Re: [PATCH v2 0/2] Cleanup io.h

"Arnd Bergmann" <arnd@xxxxxxxx> · Fri, 21 Feb 2025 18:15:30 +0100

On Fri, Feb 21, 2025, at 17:50, Andy Shevchenko wrote:
> On Fri, Feb 21, 2025 at 11:15:47AM +0100, Arnd Bergmann wrote:
>> As you already found, removing an old indirect #include that is
>> no longer needed usually leads to some files breaking. The more
>> impactful your change is in terms of build speed, the more
>> things break! I think in this case, removing linux/err.h and
>> linux/bug.h made very little difference because they are very
>> small files in terms of what else they include.
>
> While this is all true, removing unneeded inclusions rarely can lead to the
> "extra work with a little gain". When there is a replacement to the low
> level ones, it's also an improvement in my opinion and won't be harmful in
> the future. But I agree, that the stuff is way too tangled already and requires
> an enormous work to untangle it, even if doing it structurally.

The problem I see with prematurely applying small improvements like this
one is that they always cause build regressions, at least if the change
is any good. If we can find some more impactful changes like this one,
we can group them together in a branch and test them a lot better before
they even reach linux-next.

I mainly want to avoid people getting angry at Raag for repeatedly
breaking their subsystems by pushing small patches one at a time.

> Do you have your scripts for the showed statistics being published somewhere?

I had a good set of scripts on an older machine and might still
have some backups of that somewhere, but just hacked up something
ad-hoc today beased on what I remembered from that time. Here
are the snippets that you might find useful.

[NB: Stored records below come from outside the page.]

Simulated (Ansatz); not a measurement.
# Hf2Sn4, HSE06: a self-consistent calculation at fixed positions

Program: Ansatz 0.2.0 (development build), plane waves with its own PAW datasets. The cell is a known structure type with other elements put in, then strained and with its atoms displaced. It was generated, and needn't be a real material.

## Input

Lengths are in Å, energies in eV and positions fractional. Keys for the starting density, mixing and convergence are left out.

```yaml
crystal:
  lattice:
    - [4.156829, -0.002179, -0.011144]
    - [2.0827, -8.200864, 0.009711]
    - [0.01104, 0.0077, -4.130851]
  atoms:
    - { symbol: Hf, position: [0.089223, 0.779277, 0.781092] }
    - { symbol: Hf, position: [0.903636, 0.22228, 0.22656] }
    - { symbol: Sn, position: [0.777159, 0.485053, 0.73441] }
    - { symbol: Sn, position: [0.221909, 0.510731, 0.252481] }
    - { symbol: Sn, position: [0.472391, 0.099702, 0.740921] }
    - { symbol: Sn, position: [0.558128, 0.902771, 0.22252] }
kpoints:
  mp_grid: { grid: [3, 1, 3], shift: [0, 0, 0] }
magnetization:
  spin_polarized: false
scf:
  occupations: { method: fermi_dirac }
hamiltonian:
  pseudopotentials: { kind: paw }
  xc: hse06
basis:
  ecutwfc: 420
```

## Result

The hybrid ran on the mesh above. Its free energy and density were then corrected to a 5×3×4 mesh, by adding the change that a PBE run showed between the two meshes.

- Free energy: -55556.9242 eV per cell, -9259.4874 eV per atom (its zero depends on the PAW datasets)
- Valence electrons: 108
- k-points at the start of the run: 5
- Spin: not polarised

A patch to Kbuild to create a list of each included header for each
object file built in a given configuration (similar to the .filename.o.d
files, but in a format I found more convenient):

--- a/scripts/Makefile.lib
+++ b/scripts/Makefile.lib
@@ -307,7 +307,8 @@ cmd_ld_single = $(if $(objtool-enabled)$(is-single-obj-m), ; $(LD) $(ld_flags) -
 endif
 
 quiet_cmd_cc_o_c = CC $(quiet_modtag)  $@
-      cmd_cc_o_c = $(CC) $(c_flags) -c -o $@ $< \
+      cmd_cc_o_c = $(CC) $(c_flags) -c -o $@ $< ; \
+                   $(CC) $(c_flags) -E -o - $< | grep ^\#.*include | cut -f 2 -d\" | sort -u > $@.includes \
                $(cmd_ld_single) \
                $(cmd_objtool)
 
shell oneliner to find the header files that are most commonly included
from those files:

$ find -name \*includes | xargs cat | sort | uniq -c | sed -e 's:\./\|\././::g' | sort -rn | head -n 1000 > mostincluded

oneliner to preprocess each of those headers 

$ cat mostincluded | grep include/linux | while read a i ; do gcc -E $i -o ${i%.h}.i ${GCCARGS} ; done

oneliner to sort by product of includes and lines:

$ cat mostincluded | grep include/linux/ | while read a b ; do if [ -e ${b%.h}.i ] ; then echo $a `wc -l ${b%.h}.i` ; fi ; done | sort -n -k2 | while read a b c ; do echo $[$a * $b] $a $b $c ; done | sort -nr > fulllist

In the old days, I had cleaner versions of these in an automated script,
and produced a .dot file to visualize the dependencies with graphviz.
I did get to the point of more than doubling compile speed, so there was
a clear incentive to continue. In fact, the further I got along the way,
the better the savings. In the end I gave up when I could not
get to a useful subset to upstream first that wouldn't already break
hundreds of drivers.

The best idea I have to avoid that is to pick one header to clean up
from my list and do all the prerequisites but not actually break anything
at first.

      Arnd